Mechanical failures account for about 60 percent of all drive failures. Most mechanical failures result from gradual wear, although an eventual failure may be catastrophic. However, before complete failure occurs, there are usually certain indications that failure is imminent. These may include increased heat output, increased noise level, problems with reading and writing of data, a marked increase in the number of damaged disk sectors, and so on.
The purpose of S.M.A.R.T. is to warn a user or system administrator of impending drive failure while there is still time to take preventative action, such as copying the data to a replacement device. Approximately 30% of failures can be predicted by S.M.A.R.T. Work at Google on over 100,000 drives has shown little overall predictive value of S.M.A.R.T. status as a whole, but suggests that certain sub-categories of information which some S.M.A.R.T. implementations track do correlate with actual failure rates – specifically, in the 60 days following the first scan error on a drive, the drive is, on average, 39 times more likely to fail than it would have been had no such error occurred. Also, first errors in reallocations, offline reallocations and probational counts are strongly correlated to higher probabilities of failure.
PCTechGuide's page on S.M.A.R.T. (2003) comments that the technology has gone through three phases:
Later, another variant, which was named IntelliSafe, was created by computer manufacturer Compaq and disk drive manufacturers Seagate, Quantum, and Conner . The disk drives would measure the disk’s "health parameters", and the values would be transferred to the operating system and user-space monitoring software. Each disk drive vendor was free to decide which parameters were to be included for monitoring, and what their thresholds should be. The unification was at the protocol level with the host.
Compaq submitted their implementation to Small Form Committee for standardization in early 1995. It was supported by IBM, by Compaq's development partners Seagate, Quantum, and Conner, and by Western Digital, who did not have a failure prediction system at the time. The Committee chose IntelliSafe's approach, as it provided more flexibility. The resulting jointly developed standard was named S.M.A.R.T.

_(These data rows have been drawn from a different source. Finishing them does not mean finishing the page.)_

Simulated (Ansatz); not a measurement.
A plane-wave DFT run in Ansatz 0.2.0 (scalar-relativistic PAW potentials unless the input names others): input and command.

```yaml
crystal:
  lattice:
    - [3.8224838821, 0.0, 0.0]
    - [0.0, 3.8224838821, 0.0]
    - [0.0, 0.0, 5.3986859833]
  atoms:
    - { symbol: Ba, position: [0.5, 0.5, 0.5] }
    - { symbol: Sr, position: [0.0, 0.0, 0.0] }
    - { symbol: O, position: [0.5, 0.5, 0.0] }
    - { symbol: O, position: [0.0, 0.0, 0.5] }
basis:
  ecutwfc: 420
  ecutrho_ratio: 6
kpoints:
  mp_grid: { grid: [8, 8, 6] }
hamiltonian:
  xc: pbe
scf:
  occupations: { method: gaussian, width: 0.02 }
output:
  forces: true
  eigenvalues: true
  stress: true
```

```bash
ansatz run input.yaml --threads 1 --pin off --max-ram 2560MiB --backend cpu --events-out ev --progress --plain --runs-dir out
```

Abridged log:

The most basic information that SMART provides is the SMART status. It provides only two values: "threshold not exceeded" and "threshold exceeded". Often these are represented as "drive OK" or "drive fail" respectively. A "threshold exceeded" value is intended to indicate that there is a relatively high probability that the drive will not be able to honour its specification in the future – that is, the drive is "about to fail". The predicted failure may be catastrophic or may be something as subtle as the inability to write to certain sectors, or perhaps slower performance than the manufacturer's declared minimum.
The SMART status does not necessarily indicate the drive's past or present reliability. If a drive has already failed catastrophically, the SMART status may be inaccessible. Alternatively, if a drive has experienced problems in the past, but the sensors no longer detect such problems, the SMART status may, depending on the manufacturer's programming, suggest that the drive is now sound.
The inability to read some sectors is not always an indication that a drive is about to fail. One way that unreadable sectors may be created, even when the drive is functioning within specification, is through a sudden power failure while the drive is writing. In order to prevent this problem, modern hard drives will always finish writing at least the current sector immediately after the power fails (typically using rotational energy from the disk). Also, even if the physical disk is damaged at one location, such that a certain sector is unreadable, the disk may be able to use spare space to replace the bad area, so that the sector can be overwritten.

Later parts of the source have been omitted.